Edward Snowden came from a porous intelligence network in which public and private sectors blend with inadequate vetting for security clearances.


Thursday, June 27, 2013


Most Americans support government surveillance as a means to reduce the risk of terrorist attacks. Those surveillance programs have escalated in an effort to manage the gushers of information being generated across the globe in the form of phone records, Internet searches, photos, videos, documents and social media musings. The scale of the data now being gathered and sifted raises new questions about whether we are trading one set of risks for new and equally troubling threats to national security.

With top secret security clearances handed out to nearly 500,000 private sector workers, it’s astonishing that this dilemma has crystalized into a single name: Edward Snowden.

The 29-year-old computer systems analyst obtained his clearance while an employee with the Central Intelligence Agency, and kept it when he entered the private sector as an employee with the contractor Booz Allen Hamilton. He has admitted to releasing sensitive documents, saying he views government snooping as an infringement on civil liberties. Yet in avoiding extradition to the United States, he has sought help from countries that have less than stellar records in that regard as well as a desire to inflict damage on this country.

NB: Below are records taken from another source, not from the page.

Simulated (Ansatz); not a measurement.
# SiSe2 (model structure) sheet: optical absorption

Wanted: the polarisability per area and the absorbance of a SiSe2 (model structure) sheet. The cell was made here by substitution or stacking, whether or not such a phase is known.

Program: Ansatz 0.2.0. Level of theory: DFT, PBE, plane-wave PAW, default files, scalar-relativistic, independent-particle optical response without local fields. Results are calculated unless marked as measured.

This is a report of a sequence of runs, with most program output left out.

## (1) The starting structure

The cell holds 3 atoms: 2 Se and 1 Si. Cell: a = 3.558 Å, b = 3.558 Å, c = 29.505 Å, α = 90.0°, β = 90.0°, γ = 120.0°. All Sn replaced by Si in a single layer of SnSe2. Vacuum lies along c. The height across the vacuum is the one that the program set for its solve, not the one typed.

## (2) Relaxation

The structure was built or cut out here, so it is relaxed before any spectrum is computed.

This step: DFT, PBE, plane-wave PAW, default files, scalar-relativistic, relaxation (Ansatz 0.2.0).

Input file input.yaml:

Snowden is a small cog in an enormous intelligence network in which top government officials glide seamlessly into the executive suites of corporate contractors, and low-level workers flit between public and private sectors with ease. The White House and congressional leaders must consider whether that fluid environment, lubricated by billion-dollar contracts, has diluted security clearance checks.

Of the 25,000 employees at Virginia-based Booz Allen, three-quarters have a government security clearance and half have top-secret clearance, according to the Associated Press. And that’s one company. All total, 1.1 million private sector workers have access to confidential government data, including 483,000 with the highest security clearance.

Defenders of the process note that a top-secret clearance investigation examines job, education, family, health, criminal and financial records over a decade, a window that may be irrelevant when large numbers of twenty­-something computer techs are being trusted to troll through massive data troves.

Hiring 483,000 new government workers hardly seems a cure for the dilemma. Instead, national leaders must re-evaluate what information they need to ensure security, who should have access to that data, and how those people should be vetted. Safety in numbers alone is merely an illusion.